“Democracy in India is only a top-dressing on an Indian soil, which is essentially undemocratic…”
∼ B.R. Ambedkar
The title of Debashish Roy Chowdhury and John Keane’s book, To Kill a Democracy: India’s Passage to Despotism, implies that India was a democracy which has been killed and transformed into despotism under Narendra Modi. Not quite; it rather argues that the current state of degeneration, though representing a kink in the slow-paced rhetorical liberalism of plutarchy, is not entirely brought about by the Hindutva dispensation. Its seeds were sown right at the time of independence.

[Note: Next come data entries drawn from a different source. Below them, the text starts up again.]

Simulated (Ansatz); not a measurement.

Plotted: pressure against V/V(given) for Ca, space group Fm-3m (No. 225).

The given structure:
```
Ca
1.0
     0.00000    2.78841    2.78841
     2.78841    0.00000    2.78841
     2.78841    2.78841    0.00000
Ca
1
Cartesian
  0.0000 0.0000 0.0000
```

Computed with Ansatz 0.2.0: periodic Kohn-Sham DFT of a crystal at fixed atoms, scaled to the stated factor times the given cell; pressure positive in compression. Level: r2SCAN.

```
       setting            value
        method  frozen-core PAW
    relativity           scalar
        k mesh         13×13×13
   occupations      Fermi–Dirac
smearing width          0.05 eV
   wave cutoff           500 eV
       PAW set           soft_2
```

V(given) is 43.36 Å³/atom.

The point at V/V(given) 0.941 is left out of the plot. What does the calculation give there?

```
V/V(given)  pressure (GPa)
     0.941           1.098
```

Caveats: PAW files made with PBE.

The Modi rule since 2014 has certainly accelerated its degeneration towards despotism on account of its anxiety to accomplish its long cherished dream of the Hindu rashtra in a compressed time frame. The uncomfortable truth propounded by the book has been hitting us off and on – that one may not find a single act of misdemeanour by this dispensation, which did not have precedence in the Congress regime in some form. Undoubtedly, Modi’s creed has been declaredly undemocratic. The Rashtriya Swayamsevak Sangh (RSS), his ideological parent, is too well known for its fascist antecedents to expect him to be democratic. He knows, all the dictators and despots in the world in recent times have grabbed power through democratic means (elections) before they killed democracy. He is marching unmistakably in their footsteps.
Debashish Roy Chowdhury and John Keane
To Kill a Democracy: India’s Passage to Despotism
Oxford University Press, 2021
The foundation of the post-colonial Indian state has itself been murky. The most precious of its creations that established its democratic credentials, the Preamble of the Constitution, proclaimed that the newly born post-partition India would be a sovereign democratic republic, which would secure to all its citizens justice, liberty, equality and fraternity. However, the Constituent Assembly that birthed it itself had hardly represented one-fourth of people, the people with property and education, even in the expanded suffrage. And therefore ‘we the people of India’ was meant to be an abstraction, a political fiction, divorced from the real people, and destined to grow antithetical to them in the course of time.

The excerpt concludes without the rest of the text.